‘DREAMERS’ DISAPPOINTED CONGRESS DEFERRED DACA DEAL
Young “Dreamers” brought to the United States illegally as children were angry and disappointed on Monday after the US Congress approved a temporary spending bill to end a three-day government shutdown without a deal to shore up their shaky legal status.
US Senate Democrats accepted the bill to restore funds to keep the government running for three more weeks in exchange for a promise by Republicans to hold a debate on the status of the young immigrants.
“It’s irresponsible of everyone in Congress not to pass something,” said Jovan Rodriguez, 27, who was brought to the United States from Mexico by his parents when he was 3 years old. “I’m really disappointed.”
End to protections
Last year, Republican US President Donald Trump ordered an end by March to protections provided to the estimated 700,000 Dreamers under the 2012 Deferred Action for Childhood Arrivals program (Daca), an executive order put in place by then Democratic President Barack Obama.

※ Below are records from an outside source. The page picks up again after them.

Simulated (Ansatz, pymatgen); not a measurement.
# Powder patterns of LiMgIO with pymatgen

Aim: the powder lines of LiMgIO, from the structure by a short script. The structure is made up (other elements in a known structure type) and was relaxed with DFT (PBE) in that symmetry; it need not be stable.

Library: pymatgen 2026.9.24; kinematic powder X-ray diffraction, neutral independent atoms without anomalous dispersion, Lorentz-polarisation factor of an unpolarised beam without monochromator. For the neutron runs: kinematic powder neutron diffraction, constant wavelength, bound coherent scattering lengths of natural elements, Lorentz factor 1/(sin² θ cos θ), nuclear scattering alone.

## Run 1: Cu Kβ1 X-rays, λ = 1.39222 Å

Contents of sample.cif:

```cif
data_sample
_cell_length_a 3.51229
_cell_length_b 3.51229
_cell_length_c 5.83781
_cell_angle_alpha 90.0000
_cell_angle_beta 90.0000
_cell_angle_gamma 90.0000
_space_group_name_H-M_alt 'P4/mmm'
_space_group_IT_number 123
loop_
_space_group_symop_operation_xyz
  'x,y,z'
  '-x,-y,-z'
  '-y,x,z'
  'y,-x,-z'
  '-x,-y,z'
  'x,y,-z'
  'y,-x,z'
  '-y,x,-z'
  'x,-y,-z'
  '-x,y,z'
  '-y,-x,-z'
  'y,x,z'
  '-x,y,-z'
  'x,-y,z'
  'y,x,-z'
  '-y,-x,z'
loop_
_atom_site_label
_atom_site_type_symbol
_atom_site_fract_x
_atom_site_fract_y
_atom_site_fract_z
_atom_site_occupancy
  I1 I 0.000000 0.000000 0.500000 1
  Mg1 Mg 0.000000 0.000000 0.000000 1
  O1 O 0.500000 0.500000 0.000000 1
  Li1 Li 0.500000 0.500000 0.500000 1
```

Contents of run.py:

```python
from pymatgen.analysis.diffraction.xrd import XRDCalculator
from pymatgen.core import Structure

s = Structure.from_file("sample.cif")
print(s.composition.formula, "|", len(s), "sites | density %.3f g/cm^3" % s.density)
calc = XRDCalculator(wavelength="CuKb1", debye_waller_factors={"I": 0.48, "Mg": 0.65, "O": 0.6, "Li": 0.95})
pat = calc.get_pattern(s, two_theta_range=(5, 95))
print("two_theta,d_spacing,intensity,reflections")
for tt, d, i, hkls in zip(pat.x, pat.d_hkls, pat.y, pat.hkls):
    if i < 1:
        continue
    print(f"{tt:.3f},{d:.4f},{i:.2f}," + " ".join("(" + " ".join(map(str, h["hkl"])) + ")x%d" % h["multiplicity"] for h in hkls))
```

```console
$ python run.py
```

Under the program, young people who qualified were allowed to live openly in the United States, working and attending college and shielded from deportation.
A court has put a temporary stay on Trump’s order.
After news of the spending bill, some Dreamers and their supporters briefly blocked the entrance to Disneyland in California.
Marches and civil disobedience were planned in Los Angeles, San Diego, Washington and elsewhere.
‘Cowardice’ of senators
Democratic lawmakers had initially vowed to oppose any bill to fund the government without an agreement to restore the Daca protections.
But Republicans refused to budge, instead tying the spending bill to a program favored by Democrats that provides health care to poor and working class children.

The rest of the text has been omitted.